Dining Services is planning to completely renovate Falcon's Nest, but the changes won't happen until summer 2012.
The University opened two newly designed dining halls-Oaks Dining Center and Carillon Place Dining-this fall.
Despite these additions, too much traffic remains at Falcon's Nest, Dining Services representatives said.
Assistant Director of Facilities and Planning, David Maley, said he met with a designer Tuesday to discuss a possible revamping.
"He is going to do a couple of proposals-one limited and one more extensive for the University to review," Maley said.
Director of Dining Services Michael Paulus also met with the designer to discuss the possible changes.
"It's very difficult to queue approximately 20,000 students who love to eat lunch at the same time," Paulus said.
Traffic problems initiated early renovations of Falcon's Nest in 2003. Those changes included bringing in national brands such as Steak Escape and Jamba Juice.
After adding these attractions, students overflowed the Nest, Maley said.
As a response, Dining Services implemented exclusive flex funds-a limited portion of meal plan only used at the Union-to disperse traffic to residential dining halls.
It helped, but the problem wasn't fixed, Maley said.
"Falcon's Nest was still congested, small and inefficient," he said.
Maley said it was considered a beautiful facility.
But after two days of people stumbling over one other, he said he knew it ultimately would fail.
"I like to joke it was designed for looks, not function," Maley said.
Eight years after the change, Paulus agrees the layout must be revisited.
"It wasn't designed for current trends," Paulus said. "It's set up like a cave and it diminishes customer service. It's time to make sense of the [lackluster] customer experience."
Falcon's Nest cashier Marge Stewart said she might have a solution.
"I think the best idea would be to move Steak Escape to where Wendy's is now," Stewart said. "Steak Escape has the most customers. That would really open the bottleneck."
Wendy's contract with the University terminates at the end of this academic year, according to Dining Services representatives.
Paulus said he plans to open a dialogue with students before any construction begins in the Union.
He said he is always exploring alternate options and brands for the students.
"Student feedback is a must," Paulus said. "It doesn't do me any good to put something in that students don't like."
Paulus said huge projects will not hit the Union during the academic year to prevent more construction on campus.

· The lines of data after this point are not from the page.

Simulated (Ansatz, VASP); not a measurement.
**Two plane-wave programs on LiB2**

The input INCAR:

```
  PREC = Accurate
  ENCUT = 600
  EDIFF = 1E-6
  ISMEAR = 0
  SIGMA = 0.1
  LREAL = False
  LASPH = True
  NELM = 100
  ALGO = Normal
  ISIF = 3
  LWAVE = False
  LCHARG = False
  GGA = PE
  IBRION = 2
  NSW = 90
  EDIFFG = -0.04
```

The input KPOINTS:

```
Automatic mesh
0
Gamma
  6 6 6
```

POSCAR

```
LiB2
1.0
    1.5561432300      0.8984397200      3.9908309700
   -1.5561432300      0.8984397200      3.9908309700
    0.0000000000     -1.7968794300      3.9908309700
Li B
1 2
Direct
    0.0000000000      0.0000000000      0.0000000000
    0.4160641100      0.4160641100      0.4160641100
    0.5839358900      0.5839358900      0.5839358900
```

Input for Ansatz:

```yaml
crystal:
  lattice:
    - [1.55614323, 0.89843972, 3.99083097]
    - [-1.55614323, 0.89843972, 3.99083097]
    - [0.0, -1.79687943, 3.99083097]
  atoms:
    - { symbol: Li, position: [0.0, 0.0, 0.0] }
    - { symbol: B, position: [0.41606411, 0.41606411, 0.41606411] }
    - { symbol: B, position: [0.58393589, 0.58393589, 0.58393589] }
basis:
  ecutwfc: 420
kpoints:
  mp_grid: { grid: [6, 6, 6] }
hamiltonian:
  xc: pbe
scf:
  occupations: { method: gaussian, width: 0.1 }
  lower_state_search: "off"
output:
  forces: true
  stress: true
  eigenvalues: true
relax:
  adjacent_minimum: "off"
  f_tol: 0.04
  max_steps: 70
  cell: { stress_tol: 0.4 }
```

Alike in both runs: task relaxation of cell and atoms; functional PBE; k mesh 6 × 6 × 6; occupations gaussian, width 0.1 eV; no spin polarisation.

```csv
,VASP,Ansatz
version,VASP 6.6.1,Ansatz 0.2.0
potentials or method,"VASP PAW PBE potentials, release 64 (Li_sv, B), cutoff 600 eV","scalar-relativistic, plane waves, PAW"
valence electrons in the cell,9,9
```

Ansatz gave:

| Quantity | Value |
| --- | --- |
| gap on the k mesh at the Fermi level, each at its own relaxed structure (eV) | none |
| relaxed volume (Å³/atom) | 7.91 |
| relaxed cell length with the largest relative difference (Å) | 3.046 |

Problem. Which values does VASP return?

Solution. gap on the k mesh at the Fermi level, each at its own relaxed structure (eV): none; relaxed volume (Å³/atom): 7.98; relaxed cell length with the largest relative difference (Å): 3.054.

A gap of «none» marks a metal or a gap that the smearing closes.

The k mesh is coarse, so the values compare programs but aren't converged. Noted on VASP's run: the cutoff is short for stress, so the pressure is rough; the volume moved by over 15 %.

"An operation like this can only be done during the summer," Paulus said. "At best, it would take three and a half or four months."
Though a project like this could seem daunting, Maley said the reconstruction would be in good hands.
"Chartwells-the company who owns us-is a doer," Maley said. "When working with a corporation that's a true business [instead of the state] they'll be efficient and fast. They'll look at all aspects. Trust me, they want you to like it."